IMPORTANT INFORMATION!
The creator and maintainer of this web site Tony Sanderson died in June 2006. This web site is being maintained in his memory by others.
As a result information on this web site IS NOT CURRENT OR ACCURATE and should not be relied upon at all.

A console-window driven audio peak-limiter

Background


LEVEL is a non-realtime command-line-driven audio levelling (AGC) utility. It currently accepts 'WAV' format audio files only.

It's main purpose in life is to automatically adjust the volume of WAV files before burning them onto CDs or encoding them to MP3/RealAudio for this web site.

It can do this in one of two ways - either by continuously (dynamically) adjusting the peak volume level throughout the entire file (known as peak-limiting) or by determining the optimum fixed volume level and then applying that (normalising).

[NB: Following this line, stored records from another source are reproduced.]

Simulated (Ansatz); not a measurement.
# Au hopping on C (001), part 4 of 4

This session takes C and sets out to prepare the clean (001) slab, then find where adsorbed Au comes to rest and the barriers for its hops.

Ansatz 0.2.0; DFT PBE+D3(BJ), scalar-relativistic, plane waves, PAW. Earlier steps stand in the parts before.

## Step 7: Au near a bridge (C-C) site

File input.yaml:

In dynamic mode, it's the equivalent of what's known in the broadcast and recording industry as a mono-band peak-limiting amplifier. Peak limiters are used in a program chain to provide a "brick wall" upper limit to peak program levels without the risk of introducing audible distortion due to waveform clipping. They're employed in AM and FM broadcast transmitters, for the mastering of audio discs and tapes, motion-picture film sound-tracks, and anywhere that the instantaneous peak signal level (usually of both polarities) needs to be maintained at or below some fixed maximum value.

Peak limiting amplifiers were originally implemented in the late 1940's using variable-mu pentode electronic vacuum tube (valve) amplifiers, with compression slopes which were generally limited to around 10:1. That is to say - above the limiting threshold, an increase of 10db in the input signal would result in an increase of 1db in the output signal. This compression slope limit of around 10:1 was a function of the technology used (and in particular, the relatively low feedback loop gain imposed by the use of multiple interstage coupling transformers).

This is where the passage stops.